Three, five, and seven
3 5 7
By Stan Shapiro MD, Grand Lodge Education Officer G.L. of MN
“Anyone who has never made a mistake has never tried anything new.” ― Albert Einstein
Mistakes and The Value of Human Err
The saying goes “To err is human” and when we err we are reminded we are not perfect. As we work to make our ashlar more perfect and to become better men, we make mistakes. Error is a vital part of how we learn to change and when we recognize how we think and feel about our mistakes, we learn more about who we really are.
It’s not always easy to admit we have made a mistake and easier to blame others, rationalize or deny it. When we recognize we have done something wrong, some of us are critical of ourselves. If we are publicly corrected, reprimanded, downsized or embarrassed, most of us are hurt. However, when we are told we did something wrong, it does not have to diminish us.
When we make mistakes, we need to have the self-confidence to admit to them, take responsibility for them and not shrug them off. When we err, we can learn to forgive ourselves and use the opportunity to learn and grow. We can be courageous about making changes and resilient and remember to appreciate what we do between successes and errors.
As we learn to practice acceptance for and grow from our mistakes, we can help our brothers and our loved ones see it is okay to err and to take responsibility for their mistakes. When a brother or family member or friend makes a mistake, we can model being slow to anger, kindness, compassion, and forgiveness. We also need to give ourselves permission to do the same to ourselves when we err.
In Adaptation to Life, George E. Vaillant, a psychiatrist, wrote “It’s all too common for caterpillars to become butterflies and then maintain that in their youth they had been little butterflies” (Harvard University Press, 1988, p. 197). As Masons when we make mistakes and see ourselves awkwardly stumbling and fumbling like a caterpillar, we need to remember we are on a lifelong journey of self discovery to become a better man and like the butterfly are capable of soaring much higher.

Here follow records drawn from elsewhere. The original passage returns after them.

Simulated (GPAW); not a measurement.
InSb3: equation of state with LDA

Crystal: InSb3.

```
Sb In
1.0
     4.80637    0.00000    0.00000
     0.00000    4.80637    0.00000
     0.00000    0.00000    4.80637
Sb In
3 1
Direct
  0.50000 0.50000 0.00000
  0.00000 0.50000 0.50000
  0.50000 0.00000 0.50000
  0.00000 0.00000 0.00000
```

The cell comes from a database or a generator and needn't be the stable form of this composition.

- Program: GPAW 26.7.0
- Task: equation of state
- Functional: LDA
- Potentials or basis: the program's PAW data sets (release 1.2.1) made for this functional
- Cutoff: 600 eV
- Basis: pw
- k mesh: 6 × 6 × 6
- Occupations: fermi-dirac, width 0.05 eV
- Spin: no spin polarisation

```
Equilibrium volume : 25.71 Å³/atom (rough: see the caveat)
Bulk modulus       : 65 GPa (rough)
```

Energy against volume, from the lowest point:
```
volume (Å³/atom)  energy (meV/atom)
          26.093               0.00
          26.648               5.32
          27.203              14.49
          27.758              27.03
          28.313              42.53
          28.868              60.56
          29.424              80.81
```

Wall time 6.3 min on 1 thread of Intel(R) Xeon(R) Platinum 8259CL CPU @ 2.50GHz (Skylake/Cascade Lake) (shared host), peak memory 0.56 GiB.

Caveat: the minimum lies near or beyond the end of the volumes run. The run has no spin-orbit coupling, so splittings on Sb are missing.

Words to Live By: “All men make mistakes, but a good man yields when he knows his course is wrong, and repairs the evil. The only crime is pride.” ― Sophocles, in Antigone
The following are quotes from an article “How to learn from your mistakes” By Scott Berkun , published on July 17 2005: “Accepting responsibility makes learning possible. Don’t equate making mistakes with being a mistake. You can’t change mistakes, but you can choose how to respond to them. Work to understand why it happened and what the factors were. What small mistakes, in sequence, contributed to the bigger mistake? Are there alternatives you should have considered but did not? What kinds of changes are required to avoid making this mistake again? What kinds of change are difficult for you? How do you think your behavior should/would change if you were in a similar situation again?”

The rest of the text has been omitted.